We were wonderfully enabled to continue with that tour quite normally, but with briefer stays in India and the Philippines, and it was only those who were very close to us, or who had a trained eye, that detected any difference in Joyce. To all others she was just the same ‘Sister Joyce’, happy as ever in the Lord and, God be praised, always emanating Christ. Probably she was in no way conscious of the little differences that were appearing. And those who were ‘in the know’ assured us of their prayers, as we continued on to Australia.
Some may be surprised when I say that the main effect on me was that I found myself positively plunged into an altogether new measure of love and devotion to my dear one. It is hard to describe, but it seemed as if new capacities for loving and caring, shall we say, new ‘areas’, were opened up within me; I was somehow swimming in a wider and deeper sea! Please remember that this is designedly a true and factual account of my own profound relationship and I want to tell as much of the whole mystery as I possibly can. I can say that Joyce’s new and evident neediness was waking me up, inwardly, to something I never knew before. And I believe that Joyce could feel it and was knowing a similar enlarging in her heart!
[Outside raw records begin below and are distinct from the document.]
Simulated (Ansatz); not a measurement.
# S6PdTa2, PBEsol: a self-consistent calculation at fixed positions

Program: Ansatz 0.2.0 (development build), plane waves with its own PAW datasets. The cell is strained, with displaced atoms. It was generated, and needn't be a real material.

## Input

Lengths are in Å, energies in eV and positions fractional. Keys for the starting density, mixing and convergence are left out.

Arriving back in Australia from Manila, we were, in God’s grace, able to secure our own comfortable home not far from Joyce’s home area, where some of her own family members had their homes, and this made possible a regular family-contact with others whom she loved. By all working together, we were able to supply that extra help which Joyce needed, and we all found it a joy. I myself was able to carry quite a load of local Bible ministry, and we were even able to have some of our own friends ‘come along and stay with us’, often for days on end. Joyce was always a kind and capable hostess.
I would like to add, too, that we were able to do everything in close oneness with our nearby church-fellowship, and we discovered again what a boon the real church family can be. While there were still areas of care and concern that had to remain our own (Gal. 6:5), there were also areas that could be, and should be, shared together (Gal. 6:2) under Him who is Father of us all. How good it is to dwell together in unity (Psalm 133)!
The time also came when we were glad of the help of people like ‘Meals on Wheels’, and later the ‘Blue Nurses Association’, always ready to help us with essential tasks. We often felt that all such were among God’s angels “sent forth to minister to the heirs of God’s salvation” (Heb. 1:14). It was all quite a new situation for us, but we had the precious and deep assurance that God was graciously leading us on in His own wise way, and we were coming to mean more and more to each other. How wonderful are God’s ways of working!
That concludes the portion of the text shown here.